I've been gone for a while. Well, not GONE... just not present. I've been on somewhat of a journey... and to catch up would take too long, so I'll just start with today.
Injured, healing and burdened with a hefty schoolwork load, I've been feeling the pressure of daily life. Admittedly, sometime between worship service and our parenting class, I flopped on the bed unwilling to move. Sundays are hard on me.
But, today is Monday. And all I can do is check today's task list and work from there.
Edit photos. Write my impression vignettes. Sketches for my next painting. Prepare for a roast beef dinner for our tenants tonight.
(I just looked outside thinking "I might take a walk around the lake...it's sunny out"... and it IS sunny... AND snowing. WTH?!)
Life has been predictable and pressured. Neither of those are my favourite things. I can handle the pressure when it's not predictable. I can handle predictability without the pressure.

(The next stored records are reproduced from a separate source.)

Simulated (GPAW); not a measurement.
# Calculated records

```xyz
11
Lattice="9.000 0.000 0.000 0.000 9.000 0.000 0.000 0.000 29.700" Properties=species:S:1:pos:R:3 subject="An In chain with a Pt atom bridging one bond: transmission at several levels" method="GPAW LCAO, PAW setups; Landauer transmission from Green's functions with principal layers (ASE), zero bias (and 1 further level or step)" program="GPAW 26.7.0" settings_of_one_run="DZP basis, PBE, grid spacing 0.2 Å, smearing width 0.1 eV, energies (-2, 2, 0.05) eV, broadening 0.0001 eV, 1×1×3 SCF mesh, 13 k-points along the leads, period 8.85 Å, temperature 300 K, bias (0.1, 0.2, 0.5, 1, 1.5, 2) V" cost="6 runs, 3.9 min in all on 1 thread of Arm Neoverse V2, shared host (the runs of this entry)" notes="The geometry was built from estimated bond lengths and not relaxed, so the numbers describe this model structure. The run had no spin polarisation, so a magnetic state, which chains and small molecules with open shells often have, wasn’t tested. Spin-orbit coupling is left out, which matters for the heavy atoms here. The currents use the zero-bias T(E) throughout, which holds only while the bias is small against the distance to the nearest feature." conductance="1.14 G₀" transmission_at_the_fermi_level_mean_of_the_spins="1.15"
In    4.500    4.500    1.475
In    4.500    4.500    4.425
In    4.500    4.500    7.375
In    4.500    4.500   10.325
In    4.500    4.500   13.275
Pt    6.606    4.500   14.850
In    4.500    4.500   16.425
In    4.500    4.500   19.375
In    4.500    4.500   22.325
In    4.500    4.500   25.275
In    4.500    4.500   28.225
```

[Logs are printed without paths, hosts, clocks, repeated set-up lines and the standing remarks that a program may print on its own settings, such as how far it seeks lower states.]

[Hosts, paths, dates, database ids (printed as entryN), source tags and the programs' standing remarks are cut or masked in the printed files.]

Or perhaps.... it's the predictability that creates the pressure. If that's it, I'm in trouble. Something tells me life after 40 is quite predictable.
I'm gonna close my computer now, and write up those impression vignettes. Sip on my coffee. And, now that it's done snowing and just pure sunshine, I'll throw on some shades and go for a drive...
Missed being here... where I almost feel... anonymous. Almost.